On Feb. 27, 46-year-old Solomon Kimeridze died of contusions in a police station located in a small Georgian town. The prosecutor's office maintains that he accidentally fell over the handrail of the third-floor stairway. Case closed.

In developed countries, mainstream news would cover the story by questioning the possibility of foul play because even in upstanding cities like Los Angeles and Chicago, people have been known to die after being accidentally pushed around too much in police stations.

In the West, people expect to hear all sides to a story. In Georgian media, there is only "our side" to a story.

The major Georgian television networks will never suggest that some bad cops may have killed a detainee because their job is to remind us that the police are all good guys and that the all-glass "see-through" police stations were supposed to guarantee transparency and honesty.

To hear how the police are really bad guys, you have to tune into Kavkasia TV and Maestro TV, Tbilisi's two small opposition television stations. In Georgia, this is called "free press."

When Georgia's three major television stations, Rustavi 2, Imedi and The Georgian Public Broadcaster covered Kimeridze's death, they all read from the same script and used the same footage for a story that emphasized how opposition leader Bidzina Ivanishvili is exploiting Kimeridze's death for political purposes.

When Ivanishvili announced his intention to challenge President Mikheil Saakashvili's authority, the multibillionaire became bad guy No. 1. The major networks have ignored his demands for an open investigation into Kimeridze's death and snub stories of how his supporters are continually intimidated by authorities. Apparently, this is also a free press.

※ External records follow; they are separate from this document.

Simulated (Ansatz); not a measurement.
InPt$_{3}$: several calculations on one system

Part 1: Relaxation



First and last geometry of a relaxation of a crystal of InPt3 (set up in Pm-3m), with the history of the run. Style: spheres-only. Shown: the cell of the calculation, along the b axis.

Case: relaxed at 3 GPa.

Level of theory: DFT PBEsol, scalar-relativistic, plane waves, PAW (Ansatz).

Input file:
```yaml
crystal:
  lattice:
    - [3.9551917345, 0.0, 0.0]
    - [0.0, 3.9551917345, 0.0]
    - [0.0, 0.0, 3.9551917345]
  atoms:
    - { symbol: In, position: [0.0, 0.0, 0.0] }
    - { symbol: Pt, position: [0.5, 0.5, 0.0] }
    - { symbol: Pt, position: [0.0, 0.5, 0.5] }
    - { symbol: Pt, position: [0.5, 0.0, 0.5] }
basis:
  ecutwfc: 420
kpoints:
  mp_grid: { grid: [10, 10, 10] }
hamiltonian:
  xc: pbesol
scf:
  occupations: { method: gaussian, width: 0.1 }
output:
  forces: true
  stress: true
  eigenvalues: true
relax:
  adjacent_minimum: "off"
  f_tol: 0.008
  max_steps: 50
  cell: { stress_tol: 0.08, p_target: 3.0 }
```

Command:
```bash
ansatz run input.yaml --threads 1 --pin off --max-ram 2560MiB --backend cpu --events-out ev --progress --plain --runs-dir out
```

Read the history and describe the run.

Ivanishvili bought the license to Igrika TV and gave it to his wife. The last time a billionaire owned a television station that broadcast anti-government views, riot cops stormed the studio during a live broadcast, threw journalists down on the floor at gunpoint, destroyed much of the station's equipment and shut it down. It is now a pro-government station. Georgia does not need another opposition television network.

Some defenders of the status quo say media freedom is better in Georgia than in Armenia and Azerbaijan, but they forget that Georgia has set itself a Western benchmark. People are tired of propaganda on television and wonder whether they'll ever be able to get two sides of a story without changing channels from one skewed station to another.

Paul Rimple is a journalist in Tbilisi.